The Senate Judiciary Committee has warned the Justice Department that it will hold up all pending nominations until the department complies with the law on nomination procedures.
At issue is the department's actions in an appointment to the U.S. Parole Commission, an independent agency within the Justice Department.
There are two problems, which are related, with the nomination: first, the Justice Department nominated the candidate for one position and then attempted to place him in another.
Then, to make this second position available, the department notified a current commission member, a Democrat, that he was being fired even though he has more than two years remaining in his six-year term.
This week Sen. Joseph R. Biden Jr. (D-Del.), a member of the Judiciary Committee, went to Chairman Strom Thurmond (R-S.C.) and asked him to hold up all nominations pending before the committee until the situation can be resolved.
Biden said yesterday that he does not want a precedent set of nominating persons for one job when they might be put into another. "I don't trust them at all. We might find the U.S. attorney for Florida in Duluth, Minn.," he said.
He described the effort to fire the Democratic commissioner as "bush league."
"What . . . difference does it make on the Parole Commission if you're a Democrat or a Republican?" he asked. "It's not a political job."
Thurmond said yesterday, "Sen. Biden has raised what appears to be a valid point concerning the nominating process. I feel certain however that we can resolve the problem with the Department of Justice."
Nominations scheduled for action last week included Alan Nelson for head of the Immigration and Naturalization Service, Robert H. Bork to the Circuit Court of Appeals, two district court judges, four U.S. attorneys and six U.S. marshals. Committee sources say there are many nominations backed up behind those.
The dispute stems from the administration's nomination in November of Benjamin F. Baer to replace Commissioner Joseph A. Nardoza, a Republican whose term expired three years ago. Nardoza's opening is in Philadelphia.
In December, about the time Baer was routinely confirmed by the Senate, Commissioner O.J. Keller, who works in the Washington office, was called by Deputy Associate Attorney General Jeffrey Harris and informed that the attorney general had decided to recommend to President Reagan that Keller be removed from the commission, and that Baer replace him rather than Nardoza in Philadelphia.
A letter from Associate Attorney General Rudolph Giuliani later in the month confirmed that Baer would take Keller's position effective March 15. In addition, Justice Department sources confirmed that there were plans to replace all six Democrats on the nine-member commission, even though they have fixed terms.
But Keller, who has 2 1/2 years remaining in his term, refused to resign, and filed a lawsuit against the administration. He called the situation "rotten politics. It's the spoils system at its worst."
When Keller asked in federal court here for a temporary restraining order a spokesman for the Justice Department said that the final decision had not been made to fire him.
Meanwhile, a preliminary legal opinion requested by the Senate Judiciary Committee says Justice does not have authority to fire Keller.

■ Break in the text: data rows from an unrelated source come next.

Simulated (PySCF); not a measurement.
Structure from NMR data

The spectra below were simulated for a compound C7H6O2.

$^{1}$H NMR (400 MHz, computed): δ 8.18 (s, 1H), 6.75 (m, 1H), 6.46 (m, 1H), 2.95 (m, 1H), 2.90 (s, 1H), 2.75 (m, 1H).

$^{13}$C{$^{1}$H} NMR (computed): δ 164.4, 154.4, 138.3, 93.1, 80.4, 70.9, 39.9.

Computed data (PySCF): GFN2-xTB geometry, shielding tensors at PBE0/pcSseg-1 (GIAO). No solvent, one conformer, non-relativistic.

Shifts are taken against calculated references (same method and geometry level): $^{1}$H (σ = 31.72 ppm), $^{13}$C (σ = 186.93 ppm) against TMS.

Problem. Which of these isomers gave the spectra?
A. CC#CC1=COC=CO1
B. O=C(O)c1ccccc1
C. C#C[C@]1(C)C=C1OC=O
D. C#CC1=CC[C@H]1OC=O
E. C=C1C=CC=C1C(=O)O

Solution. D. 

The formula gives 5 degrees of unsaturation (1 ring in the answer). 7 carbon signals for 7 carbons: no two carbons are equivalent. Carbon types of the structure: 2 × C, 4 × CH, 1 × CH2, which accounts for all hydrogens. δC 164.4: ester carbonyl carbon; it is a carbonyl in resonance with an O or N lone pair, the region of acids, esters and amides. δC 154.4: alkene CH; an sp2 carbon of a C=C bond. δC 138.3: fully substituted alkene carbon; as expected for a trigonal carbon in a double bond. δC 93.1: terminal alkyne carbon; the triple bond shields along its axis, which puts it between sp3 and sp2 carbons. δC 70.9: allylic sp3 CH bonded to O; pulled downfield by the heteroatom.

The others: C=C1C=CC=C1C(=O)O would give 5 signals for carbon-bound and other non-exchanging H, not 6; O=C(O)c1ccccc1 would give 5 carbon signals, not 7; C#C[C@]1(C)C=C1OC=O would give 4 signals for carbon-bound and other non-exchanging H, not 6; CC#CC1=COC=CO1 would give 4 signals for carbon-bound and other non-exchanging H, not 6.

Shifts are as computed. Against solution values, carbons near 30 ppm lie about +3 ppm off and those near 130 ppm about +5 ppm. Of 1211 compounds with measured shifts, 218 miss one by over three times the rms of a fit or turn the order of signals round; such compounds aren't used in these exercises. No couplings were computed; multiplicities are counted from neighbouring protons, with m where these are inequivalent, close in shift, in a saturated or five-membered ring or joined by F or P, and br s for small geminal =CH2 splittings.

The opinion, prepared by the Congressional Research Service of the Library of Congress, concluded that a parole commissioner "performs quasi-judicial and quasi-legislative functions and that Congress intended that the commission be insulated from executive control in the performance of those functions."
An aide to Thurmond called Justice to find out what was going on, and on Thursday the department sent a letter to Thurmond saying that in fact Baer was replacing neither Nardoza nor Keller. Instead, it said that he will take the place of Richard Mulcrone, who recently resigned as regional commissioner in Kansas City.
Biden said Justice will be able to clear up the situation either by putting Baer in Nardoza's position in Philadelphia or resubmitting his name for confirmation for the Kansas City opening.
The Parole Commission operates independently within Justice, and has the power to deny or approve parole applications, issue regulations and create regional offices.